Server 2003: Auditing File Access

I am looking for a way with server 2003 to audit access by a particular user to all files they have opened while they were at work. I know this is done with Group Policy but the details of how this would be setup elude me.

Could anyone either explain in detail how this might work or point me to reference material that would show me how?

Any help is greatly appreciated, thanks!

Hmm, nobody at all? Was it something I said? :dubious:

Ah well…so much for the $15 per month here.

eh…per year

I’ll take outright guesses at this point…

What about this page…

http://searchwindowssecurity.techtarget.com/tip/1,289483,sid45_gci1033853,00.html

I don’t know about WS 2003, but in NT, I’m not sure you can limit auditing to a particular user. What you can do is audit particular events (e.g. logon, logoff, file open) and then filter on the user. BTW it’s often important to log failures as well as successes.

I take it you think he’s playing Captain Hacker?

You can audit access by particular user/users/groups to any object (file, folder, printer, registry key, etc) in Server 2003.

Go to Administrative Tools–>Local Security Policy–>Local Policies–>Audit Object Access, and check “Success” and “Failure”. This will turn on auditing for any object with a SACL (System Access Control List) defined.

So, how do you define a SACL for a file? Simple…just right click on a file (or folder, or whatever) and go to Properties–>Security–>Advanced–>Auditing. Then click “Add”, then “Advanced”, then “Find Now”, and choose the User(s) or Group(s) to which you want to apply this SACL. Click OK

Then you’ll get a list of all of the auditing events you can enable. These include “Execute File”, “Delete”, “Read Attributes”, “Create Files / Write Data”, and others. Selecting “Full Control” enables them all. For each attribute you can audit either success or failure.

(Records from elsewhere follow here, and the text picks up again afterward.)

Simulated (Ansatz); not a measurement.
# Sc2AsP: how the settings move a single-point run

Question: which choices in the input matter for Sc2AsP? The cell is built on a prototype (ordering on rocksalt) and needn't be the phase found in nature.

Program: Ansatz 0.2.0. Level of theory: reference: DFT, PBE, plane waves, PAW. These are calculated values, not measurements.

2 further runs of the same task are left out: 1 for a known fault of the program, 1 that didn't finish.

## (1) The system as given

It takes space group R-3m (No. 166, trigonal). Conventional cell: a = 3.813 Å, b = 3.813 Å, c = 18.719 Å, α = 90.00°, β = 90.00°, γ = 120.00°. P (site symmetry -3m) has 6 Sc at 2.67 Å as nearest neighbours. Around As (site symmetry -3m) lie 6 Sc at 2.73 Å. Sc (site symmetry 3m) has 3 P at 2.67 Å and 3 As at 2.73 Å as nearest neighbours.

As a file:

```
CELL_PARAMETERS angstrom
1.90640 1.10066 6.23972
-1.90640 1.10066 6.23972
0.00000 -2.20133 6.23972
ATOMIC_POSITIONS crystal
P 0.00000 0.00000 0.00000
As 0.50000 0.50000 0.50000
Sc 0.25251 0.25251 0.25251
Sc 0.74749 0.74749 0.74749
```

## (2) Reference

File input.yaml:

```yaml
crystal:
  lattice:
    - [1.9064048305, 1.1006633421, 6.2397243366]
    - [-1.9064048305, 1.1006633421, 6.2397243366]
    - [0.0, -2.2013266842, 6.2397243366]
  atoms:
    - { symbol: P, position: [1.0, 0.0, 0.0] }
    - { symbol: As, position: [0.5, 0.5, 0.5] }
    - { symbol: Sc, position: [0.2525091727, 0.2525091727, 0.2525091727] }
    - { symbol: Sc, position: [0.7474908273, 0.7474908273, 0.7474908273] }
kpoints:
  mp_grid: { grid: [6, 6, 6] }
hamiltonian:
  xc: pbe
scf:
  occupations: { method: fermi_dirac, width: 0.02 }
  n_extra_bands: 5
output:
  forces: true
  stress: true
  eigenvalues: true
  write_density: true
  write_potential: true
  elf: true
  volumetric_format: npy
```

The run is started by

After you’ve enabled these things, the audit logs show up in Event Viewer under the “Security” section. Sometimes there’s a delay before it shows up in the log, even if you refresh it.

You’ll want to play with this a little bit, because it isn’t always clear from the logs exactly what’s going on. Turn on auditing for yourself first, and then watch your own logs to make sure you understand how it works.

Auditing attributes can be inherited from parent objects if you choose, and I believe domain settings override local settings.